Thursday, April 07, 2011

Non-essential workers

We are one day from a government shutdown.  The GOP House has passed a continuing resolution that will fund the government for one more week, will continue to fund the military and includes an additional $12 billion in spending cuts.  Again, this is the 2011 budget.  The budget that should have been passed last year but never was for lack of political courage in Washington.  So now we're dealing with "old" business.  Chances are this latest attempt will fail.  Chances are the government will shut down.  Fine with me.  I'm willing to wager that I won't even notice.  Most Americans won't, except for those who are attached to the government teet.

If the government shuts down, all non-essential federal employees will be furloughed.  There are approximately 800,000 workers that will be affected.

800,000 ?

Seriously?

We actually employ 800,000 people on the taxpayer payroll who are not essential for government function?  Is it just me or does this number alone reflect just how wasteful we've become?  800,000 people who do jobs that are basically unnecessary.  Call me reactionary, or antiquated, or whatever, but I think this may be part of the problem. 
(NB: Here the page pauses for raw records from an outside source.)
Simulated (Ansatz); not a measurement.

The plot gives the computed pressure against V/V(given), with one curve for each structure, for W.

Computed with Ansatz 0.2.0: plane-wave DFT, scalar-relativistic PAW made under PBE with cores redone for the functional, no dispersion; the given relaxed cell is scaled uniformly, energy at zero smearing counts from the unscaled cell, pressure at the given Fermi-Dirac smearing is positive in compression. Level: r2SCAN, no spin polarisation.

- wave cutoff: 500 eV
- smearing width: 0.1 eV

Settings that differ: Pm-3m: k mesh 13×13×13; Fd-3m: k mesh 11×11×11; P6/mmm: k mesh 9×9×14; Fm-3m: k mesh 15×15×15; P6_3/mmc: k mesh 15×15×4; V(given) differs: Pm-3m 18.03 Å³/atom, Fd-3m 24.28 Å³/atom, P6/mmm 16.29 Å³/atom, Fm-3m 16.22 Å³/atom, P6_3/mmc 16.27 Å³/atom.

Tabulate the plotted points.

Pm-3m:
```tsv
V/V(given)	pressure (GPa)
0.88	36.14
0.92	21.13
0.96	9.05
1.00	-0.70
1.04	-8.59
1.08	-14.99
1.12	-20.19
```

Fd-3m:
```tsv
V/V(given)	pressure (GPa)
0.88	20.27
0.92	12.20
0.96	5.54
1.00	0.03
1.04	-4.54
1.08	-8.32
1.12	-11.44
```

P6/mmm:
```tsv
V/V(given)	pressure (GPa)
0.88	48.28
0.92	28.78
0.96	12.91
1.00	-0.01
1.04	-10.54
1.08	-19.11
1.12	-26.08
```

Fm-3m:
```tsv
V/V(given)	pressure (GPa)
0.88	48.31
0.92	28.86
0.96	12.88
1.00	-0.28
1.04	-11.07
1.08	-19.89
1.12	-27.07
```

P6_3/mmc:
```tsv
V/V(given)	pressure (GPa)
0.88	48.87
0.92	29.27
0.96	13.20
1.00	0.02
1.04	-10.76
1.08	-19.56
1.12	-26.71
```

So I say how about we start with these jobs whenever someone in Washington decides to cut the budget.  800,000 nonessential jobs sounds like a lot of fat that could be trimmed.  When you consider the average federal employee receives $81,259.00 a year in wages and benefits then you're talking about over $65 billion annually to pay for jobs that are "NON-ESSENTIAL"!

So cut them.  Let these people work for a living.  If we're paying someone to do a non-essential job then, by definition, we can afford to cut these jobs.  Every penny counts at this moment, so cut them. 

At the very least it would be a good start.